Some depressing statistics from this month's Harper's Index:
* Minimum number of different books sold in the U.S. last year, as tracked by Nielsen BookScan: 1,446,000
* Number of these that sold fewer that 99 copies: 1,123,000
* Number that sold more than 100,000: 483
Something's gone wrong.
There's also a shrill-but-sobering polemic from Garret Keizer about the ways in which the politics of global warming tends to operate along the fantasy that the technocratic status quo we currently enjoy can somehow be indefinitely maintained at no biospheric or human-ethical cost—taking particular aim at
carbon offsets, as well as how environmental rhetoric can crowd out issues of poverty and distributive justice. It's not online yet, but here's a quote from the end that gets both the point and the tone across:
It is not enough to acknowledge that global warming exists; we also need to ask what global warming means. Surely one thing it means is that a culture that has as its highest aim the avoidance of anything remotely resembling physical work must change its life. If you want an inconvenient truth, there it is: that the very notion of convenience upon which our civilization rests is a lie that is killing us. And if you want to see how quickly green can turn yellow, make mention of that abundant, renewable fuel source whose chief emission is human sweat.

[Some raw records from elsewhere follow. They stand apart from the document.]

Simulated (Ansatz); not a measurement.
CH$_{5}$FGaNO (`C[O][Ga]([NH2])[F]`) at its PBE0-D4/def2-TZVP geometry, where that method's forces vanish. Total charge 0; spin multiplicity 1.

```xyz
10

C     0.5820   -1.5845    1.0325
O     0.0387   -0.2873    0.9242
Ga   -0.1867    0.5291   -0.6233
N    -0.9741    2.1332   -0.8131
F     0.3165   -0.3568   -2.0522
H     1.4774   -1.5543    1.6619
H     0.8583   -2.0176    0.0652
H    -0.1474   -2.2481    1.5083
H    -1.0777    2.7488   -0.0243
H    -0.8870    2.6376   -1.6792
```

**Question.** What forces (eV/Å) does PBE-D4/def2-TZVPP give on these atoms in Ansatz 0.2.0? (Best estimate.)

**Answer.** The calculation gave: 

...To put that as succinctly as possible, the days of paradise for a few are drawing to a close. The game of finding someone else in some convenient misery to fight our wars, pull our rickshaws, and serve as the offset for our every filthy indulgence is just about up. It is either Earth for all of us or hell for most of us. Those are the terms, those have always been the terms, and any approach to climate change that begins on those terms can count me as a loyal partisan. Otherwise, don't expect me to get overly excited as to which side of a golf-course heart attack shows the affluent, the educated, the suburban, and the wired a world much hotter than the one they were banking on.